It seems COOL is way ahead, riding a new wave of interest in religion. Here's an article that discusses the future of religion, and the same idea that COOL expouses - Creating your own religion!
Religion is in
Marijke van den Berg
People in the Netherlands can once again own up to their religion although the nature of that religion is increasingly becoming an individual choice.
In their book De Toekomst van God (The Future of God) trend-watcher Adjiedj Bakas and journalist Minne Buwalda predict that an increasing number of people will put together their own "hodge-podge god".
At the same time, it's young people who are turning back to orthodox religion, according to The future of God.

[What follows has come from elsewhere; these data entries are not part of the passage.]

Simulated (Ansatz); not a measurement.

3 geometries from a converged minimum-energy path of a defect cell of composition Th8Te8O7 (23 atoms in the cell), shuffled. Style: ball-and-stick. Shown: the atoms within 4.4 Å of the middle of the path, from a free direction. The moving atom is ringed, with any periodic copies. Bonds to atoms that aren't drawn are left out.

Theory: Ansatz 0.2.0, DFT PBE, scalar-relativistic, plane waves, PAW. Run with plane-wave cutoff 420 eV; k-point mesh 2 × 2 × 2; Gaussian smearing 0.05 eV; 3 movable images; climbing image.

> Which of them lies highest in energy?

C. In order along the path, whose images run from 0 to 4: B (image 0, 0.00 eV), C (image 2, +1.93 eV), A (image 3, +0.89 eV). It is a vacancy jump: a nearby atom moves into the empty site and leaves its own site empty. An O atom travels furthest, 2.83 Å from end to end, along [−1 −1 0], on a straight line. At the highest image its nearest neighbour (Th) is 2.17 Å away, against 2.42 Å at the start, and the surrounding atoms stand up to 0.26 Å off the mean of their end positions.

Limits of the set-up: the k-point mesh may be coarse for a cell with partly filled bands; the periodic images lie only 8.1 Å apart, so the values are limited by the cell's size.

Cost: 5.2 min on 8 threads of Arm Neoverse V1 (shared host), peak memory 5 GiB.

While churches are emptying in the Netherlands, Bakas and Buwalda are saying that religion is back. More than just back: religion in the 21st century going to become increasingly important, says Buwalda.
"The traditional forms of faith are indeed on the decrease. People are looking for different ways to experience religion and are shopping round to create their own God."
A good example of a hodge-podge God is the belief in reincarnation. Buwalda says:
"Reincarnation comes from Indian religions, like Hinduism and Buddhism, but research reveals that 50 percent of people in the Netherlands believe in it. That includes a lot of Christians although it is not among the official teachings of the church."
That does not always mean that religion has become more superficial nowadays in Buwalda's eyes.
"There are some people who do go reli-shopping and are not prepared to sacrifice anything for their religion. To them it is just another commodity. But many people are really seeking spiritual truth."
To see that religion is experiencing a comeback, you just have to take a look at gift shops, where spiritual symbolism has become a commercial commodity, according to the authors. Maria statues are on the shelf next to Hindu scented candles and Buddhist prayer flags are sold alongside crucifixes.
Spiritual top 5
1. Islam, mainly in big cities
2. Orthodoxy, mainly among young people
3. Charismatic churches such as the Pentecostal church
4. Hodge-podge God - mixed forms of religions
5. Buddhism among Europe's elite
Young people in particular find religious symbols trendy. Nevertheless, Bakas claims these religious objects are more than just a fad. He believes the current mixing of beliefs has resulted from globalisation. "Many people think the world is changing too quickly," says Bakas.
"People long for the old-fashioned security God used to provide in the old days, but at the same time they want to shape God into something that meets today's demands, and matches their experience of other religions and cultures. What you see is everyone is finding their own form of belief. Religion has become individualised."
1. Religion is increasingly becoming a personal choice
2. Orthodoxy is on the rise
3. Religion and spirituality are back in politics
4. Increased influence of (new) media on religious beliefs
5. Religion is becoming more commercial
6. Believers are seeking intense religious experiences
7. People are putting together their own God
Orthodox young people
Nevertheless, Bakas and Buwalda say some young people are reaching back to orthodox forms of religion precisely because their parents have liberated themselves from religion. Bakas says:
"The last generation shook off religion in the sixties. Their children grew up without religious dogmas. Now young people are choosing orthodoxy as a reaction to their upbringing. But they are doing it in their own way, for example in their own youth churches or during religious festivals. They are looking for god and meaning in the masses."